Monday, November 5, 2012

Great Works of Art

                                                                Olympia Eduard Manet



Great Works of Art
(not quite as rare as hen’s teeth but almost)

I have enjoyed looking at a number of art works (famous, infamous and obscure) but I must confess only a rare few have widened my vision of what makes some works great.  Do we need to be an art critic to recognize a really great work of art?  I think not.  When I was teaching theatre techniques to university students I often reminded them that great works of art in the theatre are truly rare.  Indeed, I could only admit to witnessing three productions I wished to call a great work of art in my forty-five years of watching hundreds of theatre productions.  Though I have seen many worthwhile and engaging productions and an equal number of not so worthwhile productions, truly great productions are once in a lifetime experiences.  I am grateful that I have experienced three such works. 

Theatre is an ephemeral art form.  Its great works cannot wear time but, with care, paintings are lasting and the works of the past are as engaging now as they were in previous periods.   While I believe great paintings are as rare as great theatre productions, we are fortunate that truly great paintings are still with us and consequently cumulative.   We have the ability to admire paintings from different periods, schools and genres  and this gives us something of a false perspective of the number of great paintings produced.  Were great paintings ephemeral, lasting a mere generation, we would become acutely aware that not so great paintings are common place.  
                                                                Pierrot, Antoine Watteau
                  While I am convinced that a great novel or play script is a conscious creation I am not so sure that the greatness of a theatre production or painting is a conscious creation.  Partly, because I can often point out the greatness of a novel or play script whereas a great painting seems to depend on the mixture of colours, texture, techniques, methods, size, rendition, subject matter and presentation in a incalculable way.                                                   
                                                                 Fifer, Eduard Manet
      
There is an element of surprise in a great painting; a recognition that there is something special but unutterable contained within the work.  Of course we try to describe the element that has no name.  We say the work comes alive for us or it seems to float before our eyes or it engages us or grabs us as other paintings do not or it becomes greater than the sum of its parts all the while believing that it is not a subjective aesthetic experience we are having but an experience that all who enjoy art must have when viewing the work.

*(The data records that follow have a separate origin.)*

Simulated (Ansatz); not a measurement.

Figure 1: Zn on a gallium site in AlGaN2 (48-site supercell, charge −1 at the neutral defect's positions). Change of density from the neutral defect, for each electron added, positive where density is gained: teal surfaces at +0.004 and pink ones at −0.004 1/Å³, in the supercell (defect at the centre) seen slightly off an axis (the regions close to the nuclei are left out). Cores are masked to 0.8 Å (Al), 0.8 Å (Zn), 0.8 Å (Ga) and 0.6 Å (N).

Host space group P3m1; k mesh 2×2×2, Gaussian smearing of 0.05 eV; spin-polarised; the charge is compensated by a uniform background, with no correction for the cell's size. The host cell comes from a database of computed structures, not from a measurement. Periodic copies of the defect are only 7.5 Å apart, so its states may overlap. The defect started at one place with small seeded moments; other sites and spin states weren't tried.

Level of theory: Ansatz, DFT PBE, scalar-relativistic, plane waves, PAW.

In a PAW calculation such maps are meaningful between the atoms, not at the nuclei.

Imagine those Homo sapiens who experienced cave art for the first time.  On a dark cold rainy day lighting has struck a tree and started a fire.  A prehistoric family is passing and one of them picks up a burning limb and with the family takes shelter in a nearby cave.  Others bring wood and soon a warming fire lights the cave.  Of a sudden, one member of the family stares at the cave wall in wonderment.  Before him is a massive painting of a bull!
                                                                         

But only one member of the family is amazed.  The others go about their business as if they cannot see anything strange and the family member who is standing in awe shouting at the painting on the wall is all but ignored.

It is not difficult for us to look at a painting for the first time because we know paintings; we know how to read them.  There are things about paintings we expect to see but our caveman doesn’t have this knowledge or expectation.  The bull is not on the wall but in the wall; it is not confused with a bull in the forest but it somehow has a life of its own.
                                                           Milkmaid, Jan Vermeer


So what makes a great work of art?  I know it sounds like a cop out but, like our caveman, you have to see it for yourself.   Great art is like a locked door that will only be noticed by those who can open it.  You will have to look at a lot of art works before you notice that door.  Art books are helpful but they cannot expose a great work of art.  What is great about a painting is lost in a photograph. 
                                                                  Chair Vincent Van Gogh
                                                                  
 I sometimes think those who worry about where art is headed, what with those popular young artist who seem to be mocking art and the vast sums being paid for their works, have never truly recognized the greatness of an art work.  Imagine a world of colour blind people and born into this word are some who have what we would call normal colour vision.  Those who have normal colour vision are able to see what most others cannot see; they will use language in way that others do not.  The majority of peoples in this world will describe those with normal colour vision as mistaken; as eccentric and unreliable and this will continue until the majority of people are forced to recognize that these seemingly eccentric people can do something the others cannot do.
                                                                  Goya, The third of May


In every generation there will be some who, on walking into lighted room, will see the greatness of art for the first time.  Our great works of art secure art; greatness will not be lost.